When I was in college, I worked at a gift and candy shop. It was an easy gig, I got to eat all the homemade chocolates I wanted, and I worked mostly unsupervised and alone. I remember distinctly, an interaction with a customer where I just wasn’t feeling it. I decided I didn’t have any energy to add anything extra to my exchange with her. She brought me her merchandise and attempted to make conversation, and I sat with a sour look on my face, going through the motions of ringing her up. (This is all horrifyingly embarrassing to me now, by the way, but as a teen, I didn’t give it a second thought.) Suddenly the woman said, “It seems like you aren’t in a good mood today.” She said it kindly, without expectation, and it hit me: She noticed I wasn’t being nice!
Wherever doulas gather, there is a question often asked: “Can I thank a nurse?” Not meaning, can I say thank you when she brings us a chair or a drink, but, when I notice a nurse going above and beyond for my client, can I send her a thank you note later? Is this appropriate?
I have heard doulas answer, absolutely not! She is just doing her job. If she hadn’t been your client’s nurse, she would have been someone else’s. She did it yesterday, she did it today, and she’ll do it tomorrow. She is being paid to work as a nurse. She is just doing her job.
As a doula and a childbirth educator, I take clients in the Bakersfield, Visalia, Hanford, and Tulare areas of Central California. I recently attended a birth where I witnessed a nurse just doing her job. It wasn’t that the nursing care she gave was poor – it was just her flat affect showed she simply had nothing else to give. Just like the teenaged-Stacie in the opening story, this nurse was going through the motions with no smiles, no casual conversation, no empathy for the pain my client was dealing with. She was on autopilot, she could have been a robot, and we all noticed it seemed like she was in a bad mood. In that moment, it felt like she hated her job and resented the fact that someone dare be having a baby on her shift in L&D.

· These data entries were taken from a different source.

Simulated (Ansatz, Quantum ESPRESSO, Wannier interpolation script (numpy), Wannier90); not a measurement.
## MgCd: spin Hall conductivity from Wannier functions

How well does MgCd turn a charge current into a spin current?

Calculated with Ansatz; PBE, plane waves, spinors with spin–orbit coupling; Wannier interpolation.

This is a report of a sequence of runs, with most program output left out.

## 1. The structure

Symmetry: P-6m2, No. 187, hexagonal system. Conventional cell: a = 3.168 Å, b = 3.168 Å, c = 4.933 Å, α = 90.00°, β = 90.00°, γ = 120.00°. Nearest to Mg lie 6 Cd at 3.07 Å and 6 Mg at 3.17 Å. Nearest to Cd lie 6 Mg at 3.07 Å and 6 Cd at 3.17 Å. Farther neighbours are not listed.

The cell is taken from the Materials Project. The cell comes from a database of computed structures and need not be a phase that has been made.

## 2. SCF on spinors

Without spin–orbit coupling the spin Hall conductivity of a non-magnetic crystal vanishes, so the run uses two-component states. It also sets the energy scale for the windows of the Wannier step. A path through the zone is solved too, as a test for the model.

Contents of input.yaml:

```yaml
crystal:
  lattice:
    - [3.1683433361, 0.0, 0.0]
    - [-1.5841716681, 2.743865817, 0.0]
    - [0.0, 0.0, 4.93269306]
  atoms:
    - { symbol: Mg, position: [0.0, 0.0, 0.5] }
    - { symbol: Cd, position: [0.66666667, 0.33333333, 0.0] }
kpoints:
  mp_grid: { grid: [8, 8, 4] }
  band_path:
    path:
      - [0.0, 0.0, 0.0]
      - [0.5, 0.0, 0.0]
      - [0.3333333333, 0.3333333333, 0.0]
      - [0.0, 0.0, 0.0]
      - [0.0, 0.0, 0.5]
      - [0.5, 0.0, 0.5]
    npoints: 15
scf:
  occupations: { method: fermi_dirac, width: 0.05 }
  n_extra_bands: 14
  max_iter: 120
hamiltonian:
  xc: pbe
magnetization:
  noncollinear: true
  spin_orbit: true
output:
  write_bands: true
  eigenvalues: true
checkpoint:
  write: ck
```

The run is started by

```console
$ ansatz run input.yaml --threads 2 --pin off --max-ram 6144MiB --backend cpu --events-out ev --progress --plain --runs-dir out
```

As people, don’t we like to hear when someone notices and appreciates the job we are doing? I know I do! Why not, then, send a note to a nurse you felt went above and beyond versus just doing her job? In fact, send it to her boss, and her boss’s boss! Send that praise onward and upward! Let the world know you appreciated this nurse’s attitudes and efforts, her care and concern.
Fortunately, I can say this is a rarity. Most of the nurses I encounter are helpful and kind to the families they serve. We all have bad days, and I bet that lady I served so long ago doesn’t even remember me and my attitude way back when. But the day your baby is born – every person who walks in or out of that room can become a permanent fixture in the recollection of that memory. I still have deep, personal feelings for the nurses who cared for me through all my births, and how grateful I am that they are filled with positivity!